Economic developments both in the US and Europe will likely be characterized by moderate growth rates and considerable uncertainty for the near future. As a result, a growing number of global institutional investors may feel hesitant to explore alternative investments. Although government and corporate bonds—with their sometimes deceptively high ratings—can seem attractive in this economic climate, they might not prove fruitful when future payment and pension obligations are taken into account. A negative return after inflation will not, for example, feed considerable retirement obligations built up over several decades. Can infrastructure investments serve as a viable alternative for institutional investors hoping to achieve higher riskadjusted returns?

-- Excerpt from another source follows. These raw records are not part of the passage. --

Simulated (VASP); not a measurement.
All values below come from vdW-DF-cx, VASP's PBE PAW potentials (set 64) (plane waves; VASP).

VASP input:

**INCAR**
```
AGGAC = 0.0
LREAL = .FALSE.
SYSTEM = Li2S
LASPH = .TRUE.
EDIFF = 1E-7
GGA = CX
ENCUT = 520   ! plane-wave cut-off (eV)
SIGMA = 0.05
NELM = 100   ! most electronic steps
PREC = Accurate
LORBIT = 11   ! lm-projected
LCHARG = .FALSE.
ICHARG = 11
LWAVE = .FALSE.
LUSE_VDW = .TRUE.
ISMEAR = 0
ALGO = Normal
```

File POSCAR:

As the global population rises, mainly in cities in the developing world, a vast amount of infrastructure must be built and retrofitted in the coming decades. Infrastructure (maintenance) in developed countries has to be brought to an acceptable level and new technology, such as low-carbon energy and transport systems and state-of-the-art water systems, requires new infrastructure. What are some considerations for an institutional investor courageous enough to explore these kinds of “alternative investments”?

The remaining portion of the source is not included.